The first rule of Post-Keynesian Economics is: You do not talk make accounting mistakes. The second rule of Post-Keynesian Economics is: You do not talk make accounting mistakes.
Jason Smith—who is a physicist—but writes a blog in Macroeconomics, wonders how equations in the simplest stock-flow consistent model given in the textbook Monetary Economics written by Wynne Godley and Marc Lavoie make any sense from a dimensional analysis viewpoint.
He says he
seem[s] to have found a major flaw.
He sees the equation:
ΔH = G – T
and wonders where the time dimensions are. For, H is the stock of money and hence has no time dimension, whereas the right hand side has flows and has time dimensions of inverse of time. For example if the US government spends $4 tn in one year, G is $4 tn/year.
In continuous time, the above equation is:
dH/dt = G – T
So how are these two equations the same?
Perhaps, Jason is not familiar with difference equations. He instead seems to prefer:
τ·ΔH = G – T
Well that’s just wrong if τ is anything different from 1, as a matter of accounting.

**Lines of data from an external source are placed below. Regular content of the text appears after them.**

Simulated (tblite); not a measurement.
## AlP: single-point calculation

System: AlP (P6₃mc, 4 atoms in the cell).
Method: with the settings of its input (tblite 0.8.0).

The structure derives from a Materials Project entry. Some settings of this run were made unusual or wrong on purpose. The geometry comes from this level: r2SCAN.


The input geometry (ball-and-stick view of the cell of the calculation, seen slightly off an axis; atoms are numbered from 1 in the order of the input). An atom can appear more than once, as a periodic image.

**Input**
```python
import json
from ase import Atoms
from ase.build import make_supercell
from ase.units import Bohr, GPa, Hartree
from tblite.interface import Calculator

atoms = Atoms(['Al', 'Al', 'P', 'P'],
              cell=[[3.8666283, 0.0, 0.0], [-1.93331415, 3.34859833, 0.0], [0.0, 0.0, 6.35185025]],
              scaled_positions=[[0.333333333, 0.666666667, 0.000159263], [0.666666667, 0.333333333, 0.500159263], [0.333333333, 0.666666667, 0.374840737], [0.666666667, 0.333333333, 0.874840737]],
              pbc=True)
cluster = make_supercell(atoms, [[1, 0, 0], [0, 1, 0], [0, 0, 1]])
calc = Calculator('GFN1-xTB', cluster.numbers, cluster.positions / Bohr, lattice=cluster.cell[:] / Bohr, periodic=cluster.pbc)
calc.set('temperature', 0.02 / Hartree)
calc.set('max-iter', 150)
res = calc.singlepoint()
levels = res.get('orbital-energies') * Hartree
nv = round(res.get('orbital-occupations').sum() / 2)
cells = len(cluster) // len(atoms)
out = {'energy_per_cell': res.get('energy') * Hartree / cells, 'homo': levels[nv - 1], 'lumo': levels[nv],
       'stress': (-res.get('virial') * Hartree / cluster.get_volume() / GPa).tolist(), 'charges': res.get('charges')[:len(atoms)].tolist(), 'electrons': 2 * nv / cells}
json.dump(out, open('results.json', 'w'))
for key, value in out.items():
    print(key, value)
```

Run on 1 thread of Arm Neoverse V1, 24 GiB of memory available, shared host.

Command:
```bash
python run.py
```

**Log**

Now moving on to time scales, it is true that in difference equations some time scale is implicit. But it doesn’t mean the methodology itself is wrong. Many physicists for example set all constants to 1 and then talk of numbers which are dimensionless.
So if a relativist sets “c=1”, i.e, the speed of light to 1, all velocities are in relation to the speed of light. So if somebody says the speed is 0.004, he/she means the speed is 0.004 times the speed of light.
But Jason Smith says:
Where does this time scale come from over which the adjustment happens? There is some decay constant (half life). It’s never specified (more on scales here and here). If you think this unspecified time scale doesn’t matter, then we can take Δt →lp and the adjustment happens instantaneously. Every model would achieve its steady state in the Planck time.
That’s not true. String theorists for example set the parameter α’ = 1. But nobody ever claims that macroscopic adjustments happen at Planckian length scales or time scales.
Coming back to economics, there’s nothing wrong in
ΔH = G – T
There’s an implicit time scale yes, such as a day, or a month, or a year, or even an infinitesimal. But parameters change accordingly. So in G&L models we have the consumption function
C = α1 ·YD + α2 ·W
where C is household consumption, YD, the disposable income and W, the household wealth.
Let’s say I start with a time period of 1 year for simplicity. α2 might be 0.4. But if I choose a time period of 1 quarter, α2 will correspondingly change to 0.1. In English: if households consume of 4/10th of their wealth in one year, they consume in 1/10th one quarter.
So if we were to model using a time scale of a quarter instead of a year, α2 will change accordingly.
But the equation
ΔH = G – T
won’t change because it is an accounting identity!
It’s the difference equation version of the differential equation:
dH/dt = G – T
Physicists can pontificate on economic matters. I myself know string theory well. But boy, they shouldn’t make mathematical errors and embarrass themselves!
In other words, accounting identities can be written as accounting identities in difference equations. What changes is values of parameters when one chooses a time scale for difference equations.
Wynne Godley’s model is touched by genius. In fact according to one of the reviewers of Monetary Economics, Lance Taylor says that it is out of choice that Wynne Godley chose a difference equation framework. They can be changed to differential equations and we’ll obtain the same underlying dynamics.
Here’s Lance Taylor in A foxy hedgehog: Wynne Godley and macroeconomic modelling
Godley has always preferred to work in discrete time, responding to the way the data are presented.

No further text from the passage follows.